Since the Browns currently seem to be in the middle of, shall we say, a quarterback quandary, I was quandarying if, in the spirit of context, I could find a way to throw some light on the subject.
Prepare to be blinded by the light.
Since their founding in 1946, the Browns have had 13 quarterbacks who have been the consensus “starting quarterback” for two or more consecutive seasons. There are 13 such quarterbacks that qualify. Among the many who don’t are, for example, all six in the parade of “he’s not the guy” one-year-onlys — Brandon Weeden, Jason Campbell, Brian Hoyer, Josh McCown, Cody Kessler and DeShone Kizer — who made huddle cameos in the six-year span from 2012-17.
Many other such failed experiments have passed through the huddle as well, but for the purposes of this study, what we’re talking about are, as we shall see, the 13 best quarterbacks in Browns history.
In trying to find a fair way to evaluate these 13 quarterbacks, I decided to rank them from 1 to 13 in the following nine career statistical categories: passing yardage, completion percentage, winning percentage, touchdown passes, percentage of touchdowns thrown when attempting to pass, percentage of times intercepted when throwing a pass, yards per completion, average passing yards per game and passer rating.

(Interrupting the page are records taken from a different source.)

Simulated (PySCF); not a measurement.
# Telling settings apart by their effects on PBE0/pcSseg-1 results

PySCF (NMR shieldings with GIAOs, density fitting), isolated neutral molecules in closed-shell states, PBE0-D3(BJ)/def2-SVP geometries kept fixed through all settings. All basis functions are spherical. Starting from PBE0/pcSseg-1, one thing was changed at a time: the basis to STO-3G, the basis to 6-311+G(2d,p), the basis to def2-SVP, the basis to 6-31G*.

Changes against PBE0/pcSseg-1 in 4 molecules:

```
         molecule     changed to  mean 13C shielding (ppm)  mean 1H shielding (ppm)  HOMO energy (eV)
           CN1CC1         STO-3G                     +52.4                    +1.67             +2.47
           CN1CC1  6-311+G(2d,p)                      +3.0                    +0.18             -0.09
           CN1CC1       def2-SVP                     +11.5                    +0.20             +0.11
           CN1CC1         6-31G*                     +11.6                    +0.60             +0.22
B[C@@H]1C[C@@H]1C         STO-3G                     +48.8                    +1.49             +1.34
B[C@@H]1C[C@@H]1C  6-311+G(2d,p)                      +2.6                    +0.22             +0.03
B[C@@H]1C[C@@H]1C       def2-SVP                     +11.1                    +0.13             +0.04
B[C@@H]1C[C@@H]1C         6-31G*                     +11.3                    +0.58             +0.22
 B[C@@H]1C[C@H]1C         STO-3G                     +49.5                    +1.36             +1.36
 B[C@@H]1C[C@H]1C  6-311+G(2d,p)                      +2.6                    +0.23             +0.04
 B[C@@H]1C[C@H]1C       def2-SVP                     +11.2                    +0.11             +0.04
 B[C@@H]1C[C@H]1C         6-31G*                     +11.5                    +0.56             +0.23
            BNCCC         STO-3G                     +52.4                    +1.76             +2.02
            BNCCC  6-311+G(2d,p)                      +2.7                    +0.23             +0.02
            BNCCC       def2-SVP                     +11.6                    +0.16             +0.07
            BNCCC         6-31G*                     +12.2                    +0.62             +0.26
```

Each quarterback was then ranked from 1 to 13 in each of the categories, based on where they ranked vs. the other quarterbacks in each of the nine categories. For example, the leader in the category got one point, the second-place finisher got two points, etc. Each quarterback’s final score was based on the total number of points each quarterback had in all nine categories.
Here, in alphabetical order, are the 13 quarterbacks who were ranked:
Derek Anderson, Tim Couch, Otto Graham, Bernie Kosar, Baker Mayfield, Colt McCoy, Bill Nelsen, Tommy O’Connell, Mike Phipps, Milt Plum, Frank Ryan, Brian Sipe and Vinny Testaverde.
Here’s the shocker. The quarterback with the best (i.e., lowest) score was Graham, with a total of 34 points.
The quarterback with the second-best score (41) was … Mayfield.
If you saw that coming, your eyes are the envy of mine.
So in this admittedly unscientific study — nobody will ever refer to me as “Mr. Analytics” — from a group that I would argue contains the 13 best quarterbacks in Browns history, the only one that is better than Mayfield is the only one of the group in the Hall of Fame: Otto Graham.
Mayfield finished first in the group in career completion percentage (61.6) and passing yards per game (.235.4). Mayfield’s career passer rating of 87.8 is second in the group behind Plum’s 89.9.
Graham ran away from the field with a winning percentage of .802, and he led in touchdown passes.
For the record (I’m sure you’ll cut this out and keep it in your wallet or purse for the rest of your days), here is how the 13 ranked overall, with their total score in parenthesis: Graham (34), Mayfield (41), Kosar (46), Plum (49), Ryan (50), Sipe (52), Testaverde (58), Nelsen (67), Couch (72), O’Connell (81), Anderson (83), McCoy (84) and Phipps (101).
Kosar led the group in lowest interception percentage, Sipe led in passing yards, Ryan in highest percentage of touchdown passes and O’Connell in yards per completion.
Of course, the greatest measure of a quarterback’s value is how many championships did he win? This group of 13 combined to win eight championships. Graham won seven and Ryan one.
The lack of championships beyond that suggests that this group of 13 is hardly a who’s who of Hall of Fame candidates. Some might even argue that it’s merely Otto Graham and a bunch of other guys.
I would argue that Sipe and Kosar were, on their best days, elite quarterbacks. Sipe is still the only Browns player in the last 56 years to win the NFL’s Most Valuable Player Award. Kosar nearly took the Browns to back-to-back Super Bowls in the 1980s. And Frank Ryan is the only Browns quarterback in 65 years to win an NFL championship.
So the top half of this list is filled with some high-caliber quarterbacks. But Baker Mayfield finished higher than almost all of them in my little nickel-and-dime science project.
What are we to make of that?
If you’re a football player and you finish second only to Otto Graham in anything, that must mean something, right?
Or maybe this is why nobody’s ever called me “Mr. Analytics.”